Pacific Channel, New Zealand’s leading deep-tech venture capital fund has today announced a new Women in STEM Commercialisation Award worth $100,000.

“This Award is part of the company’s commitment to helping accelerate the leadership of women in STEM fields, bridge the divide that exists between research and industry and address the gender disparity that exists in venture capital funding,” said Pacific Channel managing director Brent Ogilvie.

“As a venture capital firm, there is a clear opportunity to consciously scout and empower women who are excelling in their fields, and who may have commercial interest arising from their research.

“We are all affected by the global challenges facing the world we live in, women in some areas more acutely than men, yet entrepreneurship and access to capital in the area of STEM-based deep-tech to address these challenges still tends to be more male-focused.

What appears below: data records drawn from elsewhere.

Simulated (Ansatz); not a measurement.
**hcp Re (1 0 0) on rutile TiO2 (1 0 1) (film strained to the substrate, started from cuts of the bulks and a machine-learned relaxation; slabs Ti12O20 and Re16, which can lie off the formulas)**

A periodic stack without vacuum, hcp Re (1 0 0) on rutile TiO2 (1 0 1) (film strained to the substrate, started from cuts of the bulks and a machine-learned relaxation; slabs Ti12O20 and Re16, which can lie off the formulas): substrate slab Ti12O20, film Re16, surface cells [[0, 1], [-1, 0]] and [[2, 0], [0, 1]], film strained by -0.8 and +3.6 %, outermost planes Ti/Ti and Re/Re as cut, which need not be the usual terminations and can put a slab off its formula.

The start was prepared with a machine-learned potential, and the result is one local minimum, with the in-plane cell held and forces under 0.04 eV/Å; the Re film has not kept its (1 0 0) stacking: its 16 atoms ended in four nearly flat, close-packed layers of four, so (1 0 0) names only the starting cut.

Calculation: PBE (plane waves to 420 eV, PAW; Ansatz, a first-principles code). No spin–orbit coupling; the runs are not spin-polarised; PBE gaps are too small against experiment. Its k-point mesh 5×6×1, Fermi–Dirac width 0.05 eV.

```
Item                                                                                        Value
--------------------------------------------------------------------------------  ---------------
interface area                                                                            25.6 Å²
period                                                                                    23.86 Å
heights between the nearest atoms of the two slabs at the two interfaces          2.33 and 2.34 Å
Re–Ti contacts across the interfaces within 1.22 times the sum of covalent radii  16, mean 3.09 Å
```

“In 2021, venture capital funding to support technology commercialisation in New Zealand equated to $59.5m (an increase of 78% from 2020). Of approximately 2000 high-growth start-ups, only 21.6% have women on the founding team. There is likewise a significant gap in the number of female-led STEM innovations receiving the investment needed to turn IP into technology that creates meaningful global impact and commercial success.

“Globally only 30%[1] of the world’s researchers in STEM fields are female and they make up only 28% of its workforce. With female-led teams capable of generating a 35% higher return on investment, embracing gender diversity in STEM-based commercialisation is not just a ‘nice to do’, it’s business-critical, said Mr Ogilvie.

Researcher and co-founder of Wellington-based start-up company, TasmanIon, Dr Shalini Divya welcomes the Award and talks about her journey as a female entrepreneur.

“The challenges vary and to some, they might not seem significant but combined they can be unnerving.

“Early on in my journey, being new to all the opportunities ahead of me, one of the best pieces of advice I received was to pick my battles. This was especially important because as women, I know we often need to make these choices in our lives. It’s a piece of advice I still constantly draw on and it’s gotten me through some tough situations.

“Having strong women mentors and a pathway that encourages more women to gain the competencies required to successfully commercialise their technology are important steps. I’m really lucky to be on this journey and I hope I can become that mentor for another aspiring female entrepreneur,” said Dr Divya.

Pacific Channel partner Professor Cather Simpson added “Turning science into a business isn’t easy and unfortunately, it can be even harder for women as they have more obstacles to overcome. We need to be doing everything we can to help researchers get their technology out of the lab and into use to help people and the planet.

“I feel privileged to already be helping some very talented female researchers, such as Shalini, as I know first-hand how tough the journey to commercialisation can be. We can all do so much more, and this Award is a great start.

“I’m also thrilled to be one of the judges for the Women in STEM Commercialisation Awards – knowing how many amazing innovations are out there, I expect the judging panel will have a really hard job choosing the inaugural recipient, but it’s a good problem to have,” said Professor Simpson.

The award, which is valued at $100,000 and open to female academics, will provide the recipient cash and resourcing by way of expert advice and assistance to help them commercialise their technology plus an option to access investment from the Pacific Channel Kea Fund to help drive their project forward.

Mr Ogilvie adds “As a team, we have identified a real need to encourage more women to enter and thrive in the world of science commercialisation. With our support, we can be shaping the next generation of founders and leaders. This will in turn encourage more women to take the next steps in their own commercialisation journeys, as they can already see themselves represented in the industry.

“We’re honoured to be in a position to support females in STEM fields and work alongside them to commercialise their technology and help solve some of the world’s biggest social and environmental challenges to take these technologies out of the lab and onto the global stage,” said Mr Ogilvie.